Silica gel desiccants for moisture absorption: things you need to know

Silica gel desiccants for moisture absorption: things you need to know

They’re so common that few notice them.  Bags filled with a few grams of silica gel are used for moisture protection in everything from shoe boxes to packaging for electronics. The popularity of silica gel desiccants has led to few people stopping to analyze if there aren’t superior alternatives for protecting their company’s products.

If that’s you, worry not!

In this insight, we’ve done just that for you, and by investing a couple of minutes, you’ll get a grip of how your company (and the environment too) can benefit from a switch from silica gel to calcium chloride desiccants to keep your goods safe and dry.

Let’s start by going a bit technical.

How silica gel desiccants remove moisture from the air

Silica gel and calcium chloride have different ways to remove moisture from the surrounding environment. Silica gel does it by adsorption, which means that the water molecules adhere to the surface of the silica gel. The silica gel is a very porous component with a high number of voids that may contain water when needed.

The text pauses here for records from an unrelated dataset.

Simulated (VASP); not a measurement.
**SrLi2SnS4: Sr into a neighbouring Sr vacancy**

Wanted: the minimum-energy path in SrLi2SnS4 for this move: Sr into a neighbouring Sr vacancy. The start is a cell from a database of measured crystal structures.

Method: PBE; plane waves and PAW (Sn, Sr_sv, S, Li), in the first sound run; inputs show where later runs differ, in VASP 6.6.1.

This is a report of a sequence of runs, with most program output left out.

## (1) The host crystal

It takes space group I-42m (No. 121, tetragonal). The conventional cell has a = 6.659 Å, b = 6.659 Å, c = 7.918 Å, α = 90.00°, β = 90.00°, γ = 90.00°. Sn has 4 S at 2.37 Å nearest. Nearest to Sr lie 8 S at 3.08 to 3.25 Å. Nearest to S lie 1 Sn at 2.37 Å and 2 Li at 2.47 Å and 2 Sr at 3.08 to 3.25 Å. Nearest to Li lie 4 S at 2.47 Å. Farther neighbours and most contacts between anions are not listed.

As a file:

Calcium chloride, on the other hand, is hygroscopic and deliquescent which means that it absorbs moisture and turns into liquid. Hygroscopic materials can reach a balance with the surrounding environment and absorb moisture when the relative humidity is higher than the EMC, which stands for Equilibrium Moisture Content (we talked about it in this insight). Absorption means that the water molecules dissolve into the calcium chloride rather than cling to the surface of it, as it does to silica gel.

The different processes affect how they perform in different environments:

  • Silica gel works well at unexceptional temperatures, while it may lose the capacity to adsorb at higher temperatures. At high temperatures, it might actually release moisture into the air.
  • Calcium Chloride has a much better performance when the relative humidity is high.
  • Calcium chloride increases its capacity to absorb water over time because the absorption process makes the moisture dissolve into the calcium chloride.
  • Due to the physical characteristics of the adsorption process, silica gel desiccants may be full up quickly. If that happens, their capacity to remove moisture remains low and very constant.

Our first conclusion is that calcium chloride performs better than silica gel in tougher conditions, especially when the relative humidity is high. These are conditions where moisture damages such as mould, bad smell, peeled labels and collapsed packaging are more likely. Calcium chloride also improves its capacity over time, which makes it very suitable for long journeys and unpredictable shipment conditions such as longer transit times.

Absorption rate: calcium chloride outstanding performance

In other insights, we have talked about the differences in performance between calcium chloride and silica gel desiccants in both climate-chamber tests and real-life conditions.

Placed in an environment with 30 degrees Celsius and 90% relative humidity during 30 days, calcium chloride can absorb over 250% of its weight. In the same conditions, silica gel stops at 25-30%. This means that calcium chloride has 10 times the capacity of silica gel to remove moisture from the air when the relative humidity (RH) is 90%. At 50% RH, the difference is less, but calcium chloride with its absorption rate of ca. 100% in these conditions still outperforms silica gel by around 20%.

These results may affect the dimensioning of a moisture damage prevention solutions in different ways. To reach the same level of absorption, you may need 10 times more silica gel desiccants than if you’d choose calcium chloride. This means you can exchange 40kg of silica gel desiccants with approximately 4kg of 94% purity calcium chloride desiccants. This reduction of resources can also lead to significant benefits for the environment, which we’ll explain further down.

The absorption rate difference between these materials is a key factor to keep in mind when you plan certain types of shipments.

During journeys with extreme conditions such as long duration journeys, routes with high differences in temperature, shipments from the South Hemisphere to the North, transport routes during rainy seasons or from/to tropical weather conditions, calcium chloride desiccants offer a safe margin that silica gel desiccants don’t. That’s because calcium chloride’s capacity to absorb moisture increases over time, while silica gel desiccants’ capacity decreases.

Silica gel desiccants’ carbon footprint is 20 times higher than calcium chloride desiccants.

The carbon footprint is the total amount of greenhouse gases (including carbon dioxide and methane) that are generated by a product. There’s no question that calcium chloride outperforms silica gel in this area (in a good way).

The carbon footprint of a desiccant varies depending on factors such as:

  • source and quantity of the raw material
  • type of production
  • energy used
  • source of the energy used
  • transport of material to production

Calculating the carbon footprint of a product is a complex procedure. But the general figures point to calcium chloride’s carbon footprint being half of silica gel’s. This is due to differences in the process of obtaining silica gel and calcium chloride respectively.

On top of this, we have to add the fact that we need 10 times as much silica gel to reach the same level of absorption as calcium chloride. The result of this is that the carbon footprint of calcium chloride desiccants is 1/20 of that of silica gel.